French Tax Agent Sold Crypto Holder Data for €800; Appeal Denied
A French tax official used the ‘Mira’ database to sell crypto investor home addresses to violent criminals for €800, confirming the physical security risks of centralized wealth registries.
The ultimate security vulnerability in 2026 isn’t a smart contract bug or a compromised private key. It’s a civil servant with a login. On Jan. 6, the Paris Court of Appeal denied the release of Ghalia C., a tax agent from the Bobigny (Seine-Saint-Denis) office charged with selling confidential citizen dossiers to violent criminals.
Prosecutors revealed that Ghalia C. utilized the “Mira” tax database to compile unauthorized profiles on “cryptocurrency specialists,” prison guards, and high-net-worth individuals, including billionaire Vincent Bolloré. In one confirmed instance, she sold a target’s home address and family details for just €800. The buyers subsequently executed a home invasion on a prison officer in Montreuil, assaulting him in front of his family.
The $5 Wrench Attack Goes Institutional
While the market focuses on Bitcoin’s struggle to reclaim $91,000 (-1.2% 24h), the physical threat vector has shifted from random social engineering to systemic institutional betrayal. The Ghalia C. case confirms that “air-gapped” cold storage is defenseless against state-level data leaks. The 32-year-old agent accepted payments via Western Union to facilitate what the General Inspectorate of the National Police (IGPN) describes as the “uberization” of file trafficking.
“The newest vector isn’t Telegram doxxing or compromised exchanges. It’s privileged access to state identity systems that map names to addresses, phone numbers, and family structures with a single query.”
State Databases: The New Honeypot
This internal breach arrives as France implements its controversial 2026 “Unproductive Wealth” Tax (Impôt sur la Fortune Improductive), which classifies crypto assets alongside yachts and fine art. The legislation, which narrowly passed the National Assembly in late 2025, mandates that the government maintain a centralized registry of all digital asset holdings exceeding €2 million.

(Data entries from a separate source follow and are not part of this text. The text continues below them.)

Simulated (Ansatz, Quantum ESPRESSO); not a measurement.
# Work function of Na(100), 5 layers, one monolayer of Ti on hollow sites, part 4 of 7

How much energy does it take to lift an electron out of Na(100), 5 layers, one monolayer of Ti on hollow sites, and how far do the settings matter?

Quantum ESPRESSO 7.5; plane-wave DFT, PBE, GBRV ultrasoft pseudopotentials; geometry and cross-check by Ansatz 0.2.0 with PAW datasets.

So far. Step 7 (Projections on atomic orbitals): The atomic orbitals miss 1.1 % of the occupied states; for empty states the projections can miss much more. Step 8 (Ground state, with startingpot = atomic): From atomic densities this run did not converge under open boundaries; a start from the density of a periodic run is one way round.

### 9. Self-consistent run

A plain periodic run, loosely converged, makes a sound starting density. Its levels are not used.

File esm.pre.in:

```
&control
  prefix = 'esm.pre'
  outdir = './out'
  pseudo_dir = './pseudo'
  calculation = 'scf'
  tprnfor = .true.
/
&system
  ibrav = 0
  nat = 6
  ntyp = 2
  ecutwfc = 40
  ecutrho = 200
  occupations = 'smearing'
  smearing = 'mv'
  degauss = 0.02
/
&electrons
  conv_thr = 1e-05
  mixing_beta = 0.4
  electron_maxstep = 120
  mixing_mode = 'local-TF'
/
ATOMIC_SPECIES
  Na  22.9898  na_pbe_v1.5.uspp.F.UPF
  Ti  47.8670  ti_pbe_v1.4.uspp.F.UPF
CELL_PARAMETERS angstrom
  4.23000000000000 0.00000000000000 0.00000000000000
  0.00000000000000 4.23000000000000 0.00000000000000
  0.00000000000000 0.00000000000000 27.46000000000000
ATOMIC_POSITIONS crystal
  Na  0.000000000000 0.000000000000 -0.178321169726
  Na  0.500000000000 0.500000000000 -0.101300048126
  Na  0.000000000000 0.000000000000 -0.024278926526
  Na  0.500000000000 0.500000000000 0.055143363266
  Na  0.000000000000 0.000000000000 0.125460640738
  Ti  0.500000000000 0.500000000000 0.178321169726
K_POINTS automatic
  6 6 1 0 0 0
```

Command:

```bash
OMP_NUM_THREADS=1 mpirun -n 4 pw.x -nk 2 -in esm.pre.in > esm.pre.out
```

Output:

Security researchers have long warned that such registries create a “shopping list” for organized crime. The IGPN reported 93 investigations for professional secrecy violations and 76 for database diversion in 2024 alone, signaling that the Ghalia C. incident is a statistical inevitability rather than an anomaly. While the French government issued an August 2025 decree removing crypto executives’ home addresses from the public RCS commercial registry, the tax administration retains full visibility, and as the Bobigny case proves, that data is for sale.